I first heard about Twitter back in 2006. I wasn’t sure if I’d use it, and at that time you needed to have an invitation in order to keep a check on the growth of users. In February 2007 I was able to sign up. I was able to choose “@tag” (my initials) as my username and there were still plenty of three letter names available. I was user 754,587 – not even a million at that point.
It was a very different service back then. The community was smaller – indeed it actually felt like a community. Tweets were 140 characters. You could tweet via SMS. No hashtags. No ads, images, threads, lists etc. It was just a simple chronological timeline of tweets from people that you followed. Biz Stone sent out friendly emails to users about technical updates and news about investors. I loved it.
From a professional point of view, as a tech-savvy archaeologist with an MSc half taught in the Electronics and Computer Science department at Southampton University, Twitter helped to connect me with the tech world. At the time I was building a large website on a dedicated server and learning everything as I went along. Contacts and “RTs” – manual retweets – opened my eyes to the latest happenings in Content Management Systems, server administration, and even asking questions of some highly-regarded admins. Twitter was central to my development back then. I tweeted often, about everything. Maybe I even began to have 140 character thoughts. What could I tweet next?
As well as working with websites, I was also heavily engaged with 3D scanning and archaeological 3D reconstruction. Twitter helped me keep my feet in both areas. It was the place to get news and to meet people.

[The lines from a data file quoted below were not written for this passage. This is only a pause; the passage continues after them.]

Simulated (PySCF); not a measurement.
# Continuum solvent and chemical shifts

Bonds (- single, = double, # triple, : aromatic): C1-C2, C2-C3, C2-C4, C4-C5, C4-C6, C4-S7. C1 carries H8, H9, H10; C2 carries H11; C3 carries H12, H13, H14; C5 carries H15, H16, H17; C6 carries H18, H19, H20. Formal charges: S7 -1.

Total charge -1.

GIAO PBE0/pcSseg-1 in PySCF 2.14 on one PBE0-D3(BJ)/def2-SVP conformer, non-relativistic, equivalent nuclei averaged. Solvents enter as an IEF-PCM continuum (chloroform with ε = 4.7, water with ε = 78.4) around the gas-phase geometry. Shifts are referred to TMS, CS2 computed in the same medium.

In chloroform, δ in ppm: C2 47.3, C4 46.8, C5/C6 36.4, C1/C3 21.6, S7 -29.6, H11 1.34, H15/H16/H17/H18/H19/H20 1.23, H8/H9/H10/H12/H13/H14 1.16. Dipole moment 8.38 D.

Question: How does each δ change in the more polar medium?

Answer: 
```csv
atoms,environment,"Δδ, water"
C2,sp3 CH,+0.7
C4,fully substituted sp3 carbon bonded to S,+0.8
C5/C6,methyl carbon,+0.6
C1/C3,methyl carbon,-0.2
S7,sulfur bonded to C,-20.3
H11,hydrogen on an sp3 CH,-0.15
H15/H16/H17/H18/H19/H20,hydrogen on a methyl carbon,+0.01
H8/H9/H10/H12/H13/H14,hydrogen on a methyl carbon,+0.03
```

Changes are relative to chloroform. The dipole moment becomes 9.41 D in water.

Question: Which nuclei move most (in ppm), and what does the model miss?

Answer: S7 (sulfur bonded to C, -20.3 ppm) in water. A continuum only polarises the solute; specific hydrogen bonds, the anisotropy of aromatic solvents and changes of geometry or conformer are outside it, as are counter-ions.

Twitter was the first mobile app that I ever used. First, updating by SMS was so easy to do. Then came reading the feed via a very slow 2G phone on a tiny screen via a Java app. Then in 2008 on my Nokia E71 it really arrived with its larger screen and amazing keyboard, and an app called Gravity. It was the first software on a phone that I had ever bought, and it really was superb for managing Twitter.
As Twitter got bigger and bigger, the signal to noise ratio started to get out of control. My username helped to make it all unusable. I wrote a blog post in 2009 called “Being @tag on Twitter” but to summarise, Facebook introduced @replys meaning that you could ‘tag’ your friends. Over on Twitter people gleefully started chattering that you could “@tag” your friends. Imagine the volume of notifications that I started receiving. There were a lot. I eventually had to change my username – that or abandon Twitter. So I changed it to @tomgoskar but things weren’t the same.
I still keep an eye on Twitter today, more than 15 years later. I don’t tweet very often, but I do manage some private lists to help me keep up in certain areas. But to be honest, it feels more like using an RSS aggregator sometimes. There are lots of retweets and announcements, and, anecdotally at least, not as much conversation. People have – as is the natural order of things – broken off to use Facebook or Instagram, chatting on Slack/Discord, or the deep dive that is Reddit. That’s the nature of things. When people have choice, they will choose!
With the latest news that Elon Musk, one of the richest people in the world, is to buy Twitter, I’m not sure what to think. He is known for being outspoken and somewhat erratic. He hopes to restore ‘free speech’ which I hope won’t mean that Twitter will once again welcome hate speech.
I’ve long felt that since Twitter is free to use, we, the users, are the product. We don’t really get a say on the features of the platform. I miss the many different Twitter clients that flourished before Twitter decided to cut most of them off. The open Twitter has been gone for a long time. We need to be able to pay for Twitter. I would certainly pay a small amount per month or year to get rid of ads and get some great tools for managing and refreshing my feeds. I don’t want any ranking algorithm going anywhere near my main or list feeds. I thought that Twitter Blue might be a step in this direction, but sadly not.
So once again, Twitter is at a crossroads. Once the go-to place for people to organise and get real-time news, it feels that it has become diluted. Audio ‘Spaces’, segregated ‘Communities’, privacy issues (Twitter tracks you and sells browsing and usage statistics), and so much more besides. Where will it go next? Will Elon Musk’s ownership be a blessing or a curse? Probably both. The New Yorker recently published a good summary of some of the claims and concerns over the takeover.
Let’s see what happens next, but like Flickr is currently doing, perhaps it’s time to refocus on the basics. Do one thing, and do it well.